Overview
This RFC proposes the implementation of a new MPS target in MLIR
This dialect is providing the ability for the MLIR ecosystem to target Apple devices. We implemented a new serialization target that allows compute acceleration on Apple platforms, and delivers best performance to general compute workloads across macOS, iOS, tvOS, visionOS, using the MetalPerformanceShadersGraph framework.
The new MPS target implements the following features:
- Introduces a new MPS dialect in-tree;
- Represents high level abstractions for general compute operations;
- Fully versioned, backward/forward compatible dialect with minimumDeploymentTarget for each of the major Apple operating systems;
- Serialization entirely based on MLIR bytecode.
Context
The MPS dialect represents a general purpose compute IR, leveraged within Apple in the MetalPerformanceShadersGraph (or MPSGraph) framework. The framework offers to declaratively assemble a general purpose computational graph, compile and optimize it on a given Apple device, execute it using native Objective-C and Swift APIs and deliver the best performance on each Apple platform.
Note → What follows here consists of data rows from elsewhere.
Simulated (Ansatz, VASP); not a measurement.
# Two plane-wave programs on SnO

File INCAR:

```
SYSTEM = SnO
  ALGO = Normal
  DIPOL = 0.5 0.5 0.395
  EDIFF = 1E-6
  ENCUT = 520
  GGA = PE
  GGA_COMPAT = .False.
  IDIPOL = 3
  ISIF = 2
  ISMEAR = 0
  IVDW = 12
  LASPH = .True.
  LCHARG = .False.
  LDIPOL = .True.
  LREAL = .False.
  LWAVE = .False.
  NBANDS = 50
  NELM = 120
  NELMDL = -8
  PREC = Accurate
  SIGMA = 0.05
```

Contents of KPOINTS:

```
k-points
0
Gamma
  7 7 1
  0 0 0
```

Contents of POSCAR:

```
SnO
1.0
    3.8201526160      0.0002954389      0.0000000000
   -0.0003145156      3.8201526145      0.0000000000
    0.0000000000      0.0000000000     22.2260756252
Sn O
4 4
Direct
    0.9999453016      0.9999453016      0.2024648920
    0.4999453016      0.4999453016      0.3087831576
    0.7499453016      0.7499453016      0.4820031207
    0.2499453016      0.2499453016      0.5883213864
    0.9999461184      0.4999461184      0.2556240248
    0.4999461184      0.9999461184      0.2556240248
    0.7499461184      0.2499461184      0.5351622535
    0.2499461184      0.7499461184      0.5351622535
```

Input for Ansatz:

Apple CoreML, Pytorch, Tensorflow, JAX, ONNX are frontends that today target MPSGraph on Apple devices in various capacities, either through Objective-C/Swift APIs, or within the MLIR dialect-to-dialect conversions.
Motivations
The addition of the MPS dialect in MLIR allows projects building on top of MLIR to use the MPS dialect as an exchange format in order to target Apple platforms. The workflow would be to serialize a versioned MPS module providing a minimum deployment target for an OS version, using the standard MLIR bytecode infrastructure. Apple natively supports the MPS MLIR bytecode as input with its mpsgraphtool
publicly available as part of macOS 14.0+, and then integrated as part of an Xcode project. The tool allows to convert the MPS MLIR bytecode into an mpsgraph package deployable on devices.
The community will also benefit from having the MPS dialect in-tree to leverage the large amount of bytecode tests we currently rely on internally to verify forward and backward compatibility of MLIR bytecode format. We did catch issues during our regular LLVM upgrades and having this test set in-tree would allow breaking changes to be easily caught and fixed. The MPS dialect would also be the first versioned dialect in-tree, and serve as a reference for anyone trying to implement a stable and versioning scheme using the primitives offered by MLIR.
One can even imagine a future direction where compute graphs in MPS dialect can be lowered to non-Apple HW too by converting them to other dialects, for example deploying on Nvidia or CPU or RISC-V with open source community developing open source conversions to provide cross-platform support.
MPS Dialect description
The MPS dialect currently contains 222 operations and it is designed as a stable set of operations able to support the major higher level compute frameworks. As such, the IR generally expresses the most common operations from the major compute and ML frameworks. The general design combines three principles:
- Fidelity to MPSGraph Objective-C/Swift APIs;
- Apple Backend and OS agnostic;
- Limited the operation footprint. The amount of operations is expected to grow only if new functionality cannot be mapped to existing MPS dialect operations.
Directory Setup
MPS header files will be in include/mlir/Target/MPS, include/mlir/Dialect/MPS. Sources files will be in lib/Target/MPS, lib/Dialect/MPS.
MLIR Dependencies
The MPS dialect does not depend directly on any dialect upstream. Particularly, a serialization/deserialization functionality will be exposed such that users can leverage the IR to generate versioned MLIR bytecode files that could be read in a backward compatible fashion. No current MLIR dialect is dependent on MPS. The MPS dialect is intended to remain general enough to support any major compute framework, and at the same time, independent of any particular Apple target.
Who are the future contributors/maintainers beyond those who propose the dialect?
Compute Frameworks team at Apple would be the main contributors and maintainers of this dialect as it is used in the shipping MetalPerformanceShadersGraph framework since 2020.